TOKYO (Reuters) – Australian shares climbed to a five-year peak on Monday, drawing confidence from another record high on Wall Street as investors bet the Federal Reserve will put off winding back its cheap money policies until next year.
Many analysts think the Fed will be wary of scaling back its $85 billion-a-month bond-buying program until the economic impact of a 16-day partial shutdown of the U.S. government is clearer. This kept the dollar on the defensive.
Investors face a deluge of U.S. data this week as reopened government departments catch up with their work, with September nonfarm payrolls report on Tuesday seen as the most important.
U.S. employers are forecast to have added 180,000 workers last month, with the unemployment rate steady at 7.3 percent, a Reuters poll showed.
“Such strong readings would again ignite a debate on an imminent start of U.S. tapering, but given that the full impact of the recent shutdown may take some further time to emerge, we continue to see tapering in first quarter next year,” analysts at Societe Generale, who forecast employment would rise by 240,000, wrote in a note.
In terms of valuations, the S&P 500’s 12-month forward price-to-earnings ratio stood at 13.9, in line with its 10-year average of 14 and slightly above the Nikkei’s (NIK:^9452) 13.5 and the pan-European STOXX Euro 600 (.STOXX) index’s 12.7, data from Thomson Reuters Datastream showed.

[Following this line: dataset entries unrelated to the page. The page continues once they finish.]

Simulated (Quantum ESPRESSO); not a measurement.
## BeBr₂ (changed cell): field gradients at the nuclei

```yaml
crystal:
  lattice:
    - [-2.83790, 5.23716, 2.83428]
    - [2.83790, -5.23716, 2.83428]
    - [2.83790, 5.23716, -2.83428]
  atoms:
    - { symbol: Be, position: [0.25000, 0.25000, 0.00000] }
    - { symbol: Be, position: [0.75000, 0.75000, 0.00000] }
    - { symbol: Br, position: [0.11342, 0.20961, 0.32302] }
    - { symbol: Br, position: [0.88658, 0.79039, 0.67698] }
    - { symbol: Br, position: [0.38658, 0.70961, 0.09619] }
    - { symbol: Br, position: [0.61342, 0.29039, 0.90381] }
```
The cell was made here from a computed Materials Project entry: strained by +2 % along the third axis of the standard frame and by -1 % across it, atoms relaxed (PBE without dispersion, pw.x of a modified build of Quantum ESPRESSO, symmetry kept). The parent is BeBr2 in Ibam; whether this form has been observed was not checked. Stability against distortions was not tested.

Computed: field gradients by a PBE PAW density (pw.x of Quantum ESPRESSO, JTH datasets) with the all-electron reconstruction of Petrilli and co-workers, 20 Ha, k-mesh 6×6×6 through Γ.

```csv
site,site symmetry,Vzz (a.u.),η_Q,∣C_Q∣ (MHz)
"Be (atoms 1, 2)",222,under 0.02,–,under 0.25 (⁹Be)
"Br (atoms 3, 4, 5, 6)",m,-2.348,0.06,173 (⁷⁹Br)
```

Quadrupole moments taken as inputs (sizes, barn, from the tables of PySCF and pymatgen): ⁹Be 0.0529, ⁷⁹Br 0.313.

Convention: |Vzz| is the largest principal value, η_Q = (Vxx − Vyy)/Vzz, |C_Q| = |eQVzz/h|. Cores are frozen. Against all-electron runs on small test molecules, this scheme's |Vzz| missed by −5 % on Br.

Tokyo’s Nikkei advanced 0.8 percent to a three-week high in relatively light trade. It is up 41 percent this year, spurred by fiscal and monetary stimulus, and its 30-day implied volatility has risen sharply above that in the United States and Europe, Datastream figures showed.
DEFENSIVE DOLLAR
The dollar index (.DXY), which tracks the greenback against a basket of major currencies, was at 79.676 on Monday, not far from an eight-month low of 79.478 touched on Friday.
The dollar was steady at $1.36775 to the euro after hitting an eight-month low at $1.3704 in the previous session, and up a touch at 97.77 yen.
Barclays Capital analysts said a strong reading in the U.S. jobs data could see markets pare back expectations of a delay in the Fed’s tapering, which would lead to a rally in the dollar.
“We forecast nonfarm payrolls to increase by 200,000 and the unemployment rate to decline to 7.2 percent. Results in line with our forecast would likely lead to a broad U.S. dollar rally, as expectations for a taper delay are pared back,” they wrote in a note.
In the commodity markets, Brent crude added 0.1 percent to be just above $110 a barrel, building on Friday’s 0.8 percent rise.
Gold gained 0.2 percent to around $1,318.7 an ounce, having posted its best weekly rise in two months last week.